# RC Circuits, time to charge a capacitor

1. Oct 17, 2011

### iiiiaann

1. The problem statement, all variables and given/known data
Switch S in the figure below is closed at time t = 0, to begin charging an initially uncharged capacitor of capacitance C = 13.0 µF through a resistor of resistance R = 24.0 . At what time is the electric potential across the capacitor equal to that across the resistor?

2. Relevant equations

i = dq/dt
q = CE(1-e^-t/RC)

3. The attempt at a solution

2. Oct 17, 2011

### SammyS

Staff Emeritus
I assume that E is the EMF of the battery.

Is q the charge on the capacitor at time, t ?

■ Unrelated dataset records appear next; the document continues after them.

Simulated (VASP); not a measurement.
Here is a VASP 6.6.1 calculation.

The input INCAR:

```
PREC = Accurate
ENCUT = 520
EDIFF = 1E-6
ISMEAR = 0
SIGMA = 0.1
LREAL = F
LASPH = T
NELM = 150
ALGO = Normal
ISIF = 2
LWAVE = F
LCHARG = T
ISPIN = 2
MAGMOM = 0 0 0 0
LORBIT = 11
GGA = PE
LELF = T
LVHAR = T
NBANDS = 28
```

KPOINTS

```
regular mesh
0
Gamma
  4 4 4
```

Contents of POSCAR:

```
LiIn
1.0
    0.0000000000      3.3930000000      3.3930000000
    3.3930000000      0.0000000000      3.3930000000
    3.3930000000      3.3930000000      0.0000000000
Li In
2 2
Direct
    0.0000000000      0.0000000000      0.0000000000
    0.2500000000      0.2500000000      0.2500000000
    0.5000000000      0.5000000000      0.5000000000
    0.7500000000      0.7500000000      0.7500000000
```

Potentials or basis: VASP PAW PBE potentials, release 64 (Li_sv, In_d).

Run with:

How much charge would be on this capacitor of the potential difference across it was E ?

3. Oct 17, 2011

### iiiiaann

the charge on the capacitor would be

Q = CV = (13e-6)(E)

if the potential difference were E

4. Oct 17, 2011

### SammyS

Staff Emeritus
At the above time, how do these two potentials compare with E , the electric potential provided by the battery?

5. Oct 17, 2011

### iiiiaann

I'm not sure i follow what you are saying? Would the combination of the 2 be equal to E?

6. Oct 17, 2011

### SammyS

Staff Emeritus
Yes, according to Kirchhoff.

Since the two are equal, what is the electric potential across the capacitor ?

7. Oct 17, 2011

### iiiiaann

Would it just be 1/2 E?

Last edited: Oct 17, 2011
8. Oct 17, 2011

### iiiiaann

where do i go from here?

9. Oct 17, 2011

### SammyS

Staff Emeritus
If the electric potential on the capacitor is E/2, then how much charge is on the capacitor?

10. Oct 17, 2011

### iiiiaann

the charge is Q = CV which would be 13uF * E / 2

11. Oct 17, 2011

### SammyS

Staff Emeritus
So, solve this equation for t when q = C(E/2)

q = CE(1-e^-t/RC)

12. Oct 17, 2011

### iiiiaann

C(E/2) = CE(1-e^-t/RC)
1/2 = 1 - e^-t/RC
e^-t/RC = 1/2
-t/RC = ln(1/2)
-t = ln(1/2) * RC
t = -1 * ln(1/2) * RC

t = -1 * -.6931 * 24 * 13e-6 = 0.000216 s = 0.216 ms

Thanks again for the help, these forums (you especially) are fantastic

13. Jan 7, 2012

### Gumba

Hello, may I ask what kind of equation q = CE(1-e^-t/RC) is? Does the problem give it as the equation which determines the time to charge of the capacitor through this RC circuit? How do they get to such an equation?

14. Jan 7, 2012

### technician

If you check your capacitor equations you will find a more convenient expression for the voltage across a capacitor during charging.
V = Vmax(1 - e^-t/RC) so you can calculate the voltage across the capacitor t sec after switch on.
The charge equation is the same exponential form
Q = Qmax(1-e^-t/RC)
hope this helps